I guess the headline says all you need to know about today’s ‘what have you done for me lately?’ mentality among fans. While the change in power structure and coaching staff with the San Diego Chargers may have something to do with recent rumblings that quarterback Philip Rivers could be out of job soon with the Bolts, it doesn’t make the claims any less ludicrous. Although my own writings are guilty at times of wondering aloud just how long Rivers can last in San Diego surrounded by mediocre talent, that doesn’t mean it’s time to turn the page just yet.
There are still plenty of chapters left to be written in the novel that is Rivers’ NFL career. The gutsy effort that he put forth in the 2007 AFC Championship game in Foxboro against the then undefeated New England Patriots on a torn ACL is all but forgotten at this point. A steady decline in statistics since the 2010 season has put Rivers on notice according to some familiar with the organization.

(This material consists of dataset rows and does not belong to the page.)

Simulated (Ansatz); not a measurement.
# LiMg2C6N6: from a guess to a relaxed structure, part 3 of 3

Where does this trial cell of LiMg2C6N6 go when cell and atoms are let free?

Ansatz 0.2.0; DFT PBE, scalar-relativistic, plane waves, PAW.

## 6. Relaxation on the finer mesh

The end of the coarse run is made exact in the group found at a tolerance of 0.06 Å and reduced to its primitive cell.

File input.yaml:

Much of that may have more to do with his massive contract than anything else. It’s certainly hard to argue that he hasn’t at least underperformed his deal to this point, with his salary cap number at its highest point in the upcoming season at $17.11 million. Even though that is the case, Rivers’ bonus money will be all paid out by this time next year which means the team would take a minimal cap hit by turning the page at that point in time.
Perhaps the most telling indictment of Rivers came from U-T San Diego writer Kevin Acee who appeared on the NFL Network this week. According to Acee: “No one will say it, but I think that 2013 is the final audition of Philip Rivers.”
While that may be true, there aren’t even 32 quarterbacks of starting caliber in the league today. Why would an organization that has enjoyed success (albeit moderate) during the past decade move on from a signal caller that has a career 70-42 record in the regular season along with a 3-4 playoff record? When more than a half a dozen teams are frantically searching for the next ‘average’ quarterback on a yearly basis, how could the Chargers turn their back on a player that has compiled those kinds of numbers?
There are some that come down on the side of negativity toward Rivers while others will defend him to the death. Just like any other hot button topic, the idea of moving on from the veteran quarterback certainly qualifies. Will Rivers become the Dan Marino of his era and never get the ultimate prize or can he turn into the John Elway of the modern NFL and ride off into the sunset with a Lombardi or two? All that we can hope for at this point that that part of the narrative has yet to be written.